Katie Couric Documentary Targets Schwan, Klobuchar
Here’s an unlikely scene for you. A crowd of about 50 people, mostly young, some tattooed, all earnest, at the Lagoon Cinema in Uptown, booing Senator Amy Klobuchar. That was the tableau during a recent showing of the documentary Fed Up, produced and narrated by Katie Couric, about obesity in America.
The film indicts the country’s privatized school-lunch program, where pizza has become the predominant meal. Schwan Food Co., which provides 70 percent of pizzas to schools, takes a hit for lobbying on behalf of nutrition standards that define tomato paste as a vegetable. As does Sen. Klobuchar, who wrote a 2011 letter to ag secretary Tom Vilsack defending the definition. She wrote that tomato paste contributes “dietary fiber, potassium—a nutrient of concern for children—as well as vitamins A and C.”
All true, but when those words were shown on screen, the crowd seemed eager to throw tomatoes. A spokesperson for Klobuchar says the office hasn’t heard much from constituents about the film, and her position remains the same.
“Senator Klobuchar sent the letter in 2011 because she doesn’t believe pizza should be banned from schools, and was concerned that it would impact jobs and dairy in our state,” says communications director Brigit Helgen, noting that the senator opposes new efforts in Congress to curtail school nutrition rules. (There is legislation in the U.S. House that would allow schools to seek a waiver from nutrition standards.)
Schwan, which reported more than $3 billion in revenue in 2013, took a defensive posture when approached by Couric. “We declined to participate in the film, as it was clear that its narrative had already been decided and that it would not accurately represent our food or strong commitment to schools,” says Mike Smith, senior director of PR.

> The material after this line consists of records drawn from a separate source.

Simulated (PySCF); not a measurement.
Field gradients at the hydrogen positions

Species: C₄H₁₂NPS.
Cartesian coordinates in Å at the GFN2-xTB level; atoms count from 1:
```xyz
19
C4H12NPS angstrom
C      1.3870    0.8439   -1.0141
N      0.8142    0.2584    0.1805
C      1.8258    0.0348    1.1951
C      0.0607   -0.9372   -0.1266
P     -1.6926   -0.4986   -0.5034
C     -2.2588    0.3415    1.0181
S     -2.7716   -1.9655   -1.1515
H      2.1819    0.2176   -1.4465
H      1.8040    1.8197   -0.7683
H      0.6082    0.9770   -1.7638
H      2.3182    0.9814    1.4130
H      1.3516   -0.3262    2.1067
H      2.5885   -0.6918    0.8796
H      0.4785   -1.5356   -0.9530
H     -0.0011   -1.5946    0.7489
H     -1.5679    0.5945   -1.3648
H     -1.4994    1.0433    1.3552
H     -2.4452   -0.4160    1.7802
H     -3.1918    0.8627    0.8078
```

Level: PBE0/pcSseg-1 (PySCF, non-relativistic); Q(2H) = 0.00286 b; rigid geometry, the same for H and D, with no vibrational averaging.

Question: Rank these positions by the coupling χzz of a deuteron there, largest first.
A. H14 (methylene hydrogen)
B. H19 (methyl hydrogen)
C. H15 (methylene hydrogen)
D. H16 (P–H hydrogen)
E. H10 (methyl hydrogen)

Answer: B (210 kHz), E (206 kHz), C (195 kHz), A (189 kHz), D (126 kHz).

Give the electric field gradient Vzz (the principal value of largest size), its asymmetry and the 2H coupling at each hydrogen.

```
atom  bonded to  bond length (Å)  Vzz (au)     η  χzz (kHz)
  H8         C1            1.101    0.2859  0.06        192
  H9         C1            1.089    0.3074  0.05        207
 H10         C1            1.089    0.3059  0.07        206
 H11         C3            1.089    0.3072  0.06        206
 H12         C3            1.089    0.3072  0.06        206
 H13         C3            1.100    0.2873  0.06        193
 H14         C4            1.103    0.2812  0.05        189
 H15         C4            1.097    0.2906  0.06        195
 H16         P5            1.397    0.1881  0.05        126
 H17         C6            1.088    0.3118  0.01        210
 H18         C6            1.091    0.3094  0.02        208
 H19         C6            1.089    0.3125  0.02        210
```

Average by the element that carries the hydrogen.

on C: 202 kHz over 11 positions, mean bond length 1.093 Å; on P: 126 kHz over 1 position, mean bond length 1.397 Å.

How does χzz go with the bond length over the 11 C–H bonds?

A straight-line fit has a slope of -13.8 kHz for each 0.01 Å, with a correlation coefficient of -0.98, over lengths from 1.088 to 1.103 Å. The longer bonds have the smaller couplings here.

David Jacobs, a professor in the School of Public Health at the University of Minnesota, splits the pie down the middle. “It’s true that a little bit of highly salted tomato paste on a piece of refined grain—forget about whether the cheese is good or bad—is not a good meal,” he says. But he suggests the best approach is still education. “The best thing would be for us is to train our children to eat a high plant-nutrient diet.”